World Bank offers cheaper $350m loan guarantee for LNG imports
The “revolving letter of credit facility” offered by the WB’s Multilateral Investment Guarantee Agency (Miga) will provide a 100% guarantee for LCs issued by local and international banks to Petrobangla, ensuring secure and efficient access to LNG supplies
Summary:
- Loan terms are cheaper than ITFC's, saving 1 percentage point
- Proposal allows longer repayment (9 months) and renewable credit
- Guarantee may expand beyond $350M, possibly covering fuel oil too
- Current LNG reliance creates financial strain and supplier confidence issues
- MIGA previously backed major Bangladeshi energy and power projects
- Proposal could reduce electricity costs, saving up to $2.5B annually
The World Bank has proposed a $350 million loan guarantee facility for Bangladesh, presenting more favourable terms than the current foreign financing option and creating a new avenue to support the country's long-term liquefied natural gas (LNG) import requirements in 2025.
The "revolving letter of credit facility" offered by the WB's Multilateral Investment Guarantee Agency (Miga) will provide a 100% guarantee for LCs issued by local and international banks to Petrobangla, ensuring secure and efficient access to LNG supplies.
A WB document shared with the government, a copy of which has been obtained by The Business Standard, shows the loan guarantee will be one percentage point cheaper than the rates offered by the International Islamic Trade Finance Corporation (ITFC) for LNG imports.
The proposal also includes the possibility of expanding the facility beyond $350 million, though with reduced World Bank coverage.
Regarding the offer, Power, Energy and Mineral Resources Adviser Muhammad Fouzul Kabir Khan told The Business Standard that they were considering the proposal positively, as it offers lower interest rates and a longer repayment period, making it easier to settle suppliers' dues.

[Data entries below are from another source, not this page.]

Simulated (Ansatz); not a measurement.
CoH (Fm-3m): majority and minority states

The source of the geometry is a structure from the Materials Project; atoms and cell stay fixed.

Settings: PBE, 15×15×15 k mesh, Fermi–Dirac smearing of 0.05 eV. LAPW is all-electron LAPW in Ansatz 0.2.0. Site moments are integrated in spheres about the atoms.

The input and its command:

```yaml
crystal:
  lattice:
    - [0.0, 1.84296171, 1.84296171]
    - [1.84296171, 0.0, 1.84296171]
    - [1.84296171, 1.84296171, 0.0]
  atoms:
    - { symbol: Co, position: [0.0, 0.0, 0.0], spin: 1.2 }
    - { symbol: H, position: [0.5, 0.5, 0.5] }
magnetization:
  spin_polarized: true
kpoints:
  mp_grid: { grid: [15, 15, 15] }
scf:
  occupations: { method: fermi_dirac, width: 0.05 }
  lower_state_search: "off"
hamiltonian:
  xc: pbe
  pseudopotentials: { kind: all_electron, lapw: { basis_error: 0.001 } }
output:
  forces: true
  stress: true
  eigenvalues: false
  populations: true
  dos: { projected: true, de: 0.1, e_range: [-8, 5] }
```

The adviser further said the Economic Relations Division (ERD) is handling matters and will decide the guarantee amount and when the proposal can be formalised.
A senior ERD official, speaking on condition of anonymity, explained that a revolving letter of credit facility is a type of bank guarantee that allows a buyer to make multiple payments for goods or services without needing a new guarantee each time.
Once the funds are used up, it automatically renews, so the buyer can continue making payments, added the official.
He said Miga's proposal is a "positive development" given the current energy situation in Bangladesh as it will open a new avenue for LNG import financing.
"However, ERD will propose to reduce its upfront and guarantee fees," the official said, adding that if the offer is taken, Bangladesh will get a new financing window for LNG imports.
What's in the proposal
Under this guarantee, Petrobangla, Bangladesh's sole LNG importer, will be able to open letters of credit (LCs) with several foreign banks, including HSBC and Standard Chartered.
They said the final selection of banks for opening LCs will be determined through a joint agreement between the government and the WB.
Petrobangla will have the option to secure loans from these banks against the LCs. The LC will have a three-month term, while the repayment period for the loans will be nine months.
Following Miga's proposal, the energy ministry has engaged in discussions with the ERD about potentially doubling the guarantee amount. The ministry is also exploring the option of opening LCs through domestic banks.
The proposal is initially for LNG imports, the guarantee may extend to fuel oil imports in the future, the sources said.
ITFC loans for LNG
Currently, Bangladesh relies on Islamic Development Bank's ITFC for loans to import LNG, fuel oil, and chemical fertilisers. Since 1977, Bangladesh has been obtaining loans from ITFC for fuel oil imports, and it secured similar loans for LNG imports in 2023. In December 2024, Bangladesh signed an agreement with ITFC for fertiliser imports.
For FY26, the government will borrow $2.45 billion from ITFC to import fuel oil, LNG, and fertilisers. The loan will carry an interest rate of six-month SOFR plus 1.80%, along with a 0.2% administrative fee.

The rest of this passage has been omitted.